Last year, my old sparring partner George Monbiot got himself into a spot of bother. ‘Why not stick the knife in on your blog?’ various people suggested. But I didn’t because George’s travails had nothing whatsoever to do with his wrongheaded political views (which I’m more than happy to attack at every turn). They had to do with a libel he’d repeated about someone on Twitter. About this, I refused to gloat.

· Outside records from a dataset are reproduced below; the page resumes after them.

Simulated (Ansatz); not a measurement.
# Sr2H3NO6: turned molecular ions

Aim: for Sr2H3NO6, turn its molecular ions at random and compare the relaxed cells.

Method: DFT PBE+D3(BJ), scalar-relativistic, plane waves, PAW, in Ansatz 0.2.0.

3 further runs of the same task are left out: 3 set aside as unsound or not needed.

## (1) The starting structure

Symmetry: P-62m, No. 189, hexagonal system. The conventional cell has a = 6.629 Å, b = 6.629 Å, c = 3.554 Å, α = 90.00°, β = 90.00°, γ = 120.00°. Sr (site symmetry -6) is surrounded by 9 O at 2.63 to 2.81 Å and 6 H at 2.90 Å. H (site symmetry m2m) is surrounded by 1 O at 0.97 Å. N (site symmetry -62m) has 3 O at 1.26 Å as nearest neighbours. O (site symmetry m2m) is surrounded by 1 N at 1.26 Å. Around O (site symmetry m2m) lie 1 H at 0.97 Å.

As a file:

This is not because I’m an incredibly decent, warm and caring person. Well, not just. It’s because, as a fellow Twitter user, I recognised a case of ‘There but for the grace of God go I.’ Of course I felt terribly sorry for the poor fellow he’d libelled. But if the fault lay anywhere, I thought, it didn’t lie with George; rather it lay with the perpetually gaping maw of the gigantic elephant trap that is Twitter.
Twitter is a publishing medium more dangerous than any that has ever before existed. The problem is that it is once trivially ephemeral and hideously permanent. Whatever your state of mind, whether you’re drunk or sober, depressed or euphoric, it’s there waiting to capture your every thought from the moment you wake up to the moment you check your Twitter feed one last time before you go to sleep.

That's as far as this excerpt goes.